Core Concepts
Ego-Exo4D is a large-scale, diverse dataset that provides synchronized first-person (egocentric) and third-person (exocentric) video of skilled human activities, along with rich multimodal data and annotations, to enable new research on understanding skilled human behavior from multiple viewpoints.
Abstract
Ego-Exo4D is a novel dataset that captures skilled human activities from both first-person (egocentric) and third-person (exocentric) perspectives. The dataset was collected by a consortium of 15 research institutions and features 740 participants performing 43 activities across 8 domains (e.g., cooking, sports, music, healthcare) in 123 unique real-world scenes and 13 cities worldwide.
The dataset offers 1,286 hours of synchronized ego and exo video, along with rich multimodal data including audio, eye gaze, 3D point clouds, camera poses, and IMU. It also provides three types of language annotations: expert commentary that critiques the performance, first-person narrations by the participants, and third-person action descriptions.
The key insights and highlights of the dataset are:
Multimodal and multiview capture: Ego-Exo4D provides time-synchronized first-person and third-person video, enabling research on relating and translating between these complementary viewpoints.

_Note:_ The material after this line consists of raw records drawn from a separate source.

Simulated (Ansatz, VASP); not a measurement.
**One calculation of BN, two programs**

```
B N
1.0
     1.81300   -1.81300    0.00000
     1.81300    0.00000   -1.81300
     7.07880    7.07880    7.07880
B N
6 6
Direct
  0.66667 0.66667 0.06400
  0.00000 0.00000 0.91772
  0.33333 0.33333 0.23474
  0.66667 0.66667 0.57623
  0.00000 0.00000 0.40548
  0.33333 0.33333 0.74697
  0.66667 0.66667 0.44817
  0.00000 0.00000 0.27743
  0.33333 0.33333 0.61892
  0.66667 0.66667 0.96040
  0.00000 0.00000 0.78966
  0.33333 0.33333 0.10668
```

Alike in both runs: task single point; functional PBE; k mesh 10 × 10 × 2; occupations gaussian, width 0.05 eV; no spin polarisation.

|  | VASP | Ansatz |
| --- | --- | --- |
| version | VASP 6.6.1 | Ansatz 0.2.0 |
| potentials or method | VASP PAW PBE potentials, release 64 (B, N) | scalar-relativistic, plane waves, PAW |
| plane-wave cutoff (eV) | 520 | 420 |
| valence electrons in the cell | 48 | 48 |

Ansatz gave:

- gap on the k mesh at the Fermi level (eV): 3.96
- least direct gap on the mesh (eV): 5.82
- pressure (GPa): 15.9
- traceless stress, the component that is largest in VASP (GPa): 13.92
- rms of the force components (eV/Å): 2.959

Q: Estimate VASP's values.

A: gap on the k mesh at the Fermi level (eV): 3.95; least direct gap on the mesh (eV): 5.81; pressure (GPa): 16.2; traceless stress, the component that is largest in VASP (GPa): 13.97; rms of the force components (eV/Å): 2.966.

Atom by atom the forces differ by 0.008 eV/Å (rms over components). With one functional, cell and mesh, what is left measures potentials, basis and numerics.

Diverse skilled activities: The dataset covers a wide range of physical and procedural skilled activities performed by real-world experts, from sports and dance to cooking and bike repair.
Extensive annotations: In addition to the video and multimodal data, Ego-Exo4D offers rich annotations, including fine-grained activity keysteps, procedural dependencies, proficiency ratings, and 3D body/hand pose.
Benchmark tasks: The dataset introduces four families of benchmark tasks - ego-exo relation, ego(-exo) recognition, ego(-exo) proficiency estimation, and ego pose estimation - to push the frontier of first-person video understanding of skilled human activity.
Ego-Exo4D aims to fuel new research in areas such as egocentric perception, cross-view learning, multimodal activity understanding, and skill assessment. The dataset and all resources have been open-sourced to enable the broader research community.
Stats
"The dataset contains 1,286 hours of synchronized ego and exo video in total."
"There are 740 participants performing 43 activities across 8 domains in 123 unique real-world scenes."
"The dataset provides 432K sentences of atomic action descriptions, 117,812 pieces of expert commentary, and first-person narrations for 10% of the videos."
"Ego-Exo4D offers 14M frames of 3D ground truth and pseudo-ground truth annotations for body and hand pose estimation."
Quotes
"Advances in AI understanding of human skill could facilitate many applications. In augmented reality (AR), a person wearing smart glasses could quickly pick up new skills with a virtual AI coach that provides real-time guidance."
"We contend that both the egocentric and exocentric viewpoints are critical for capturing human skill. Firstly, the two viewpoints are synergistic. The first-person (ego) perspective captures the details of close-by hand-object interactions and the camera wearer's attention, whereas the third-person (exo) perspective captures the full body pose and surrounding environment context."
"Ego-Exo4D is the community's first diverse, large-scale multimodal multiview video resource. We have open sourced all the data, annotations, camera rig protocol, and benchmarks. With this release, we aim to fuel new research in ego-exo, multimodal activity, and beyond."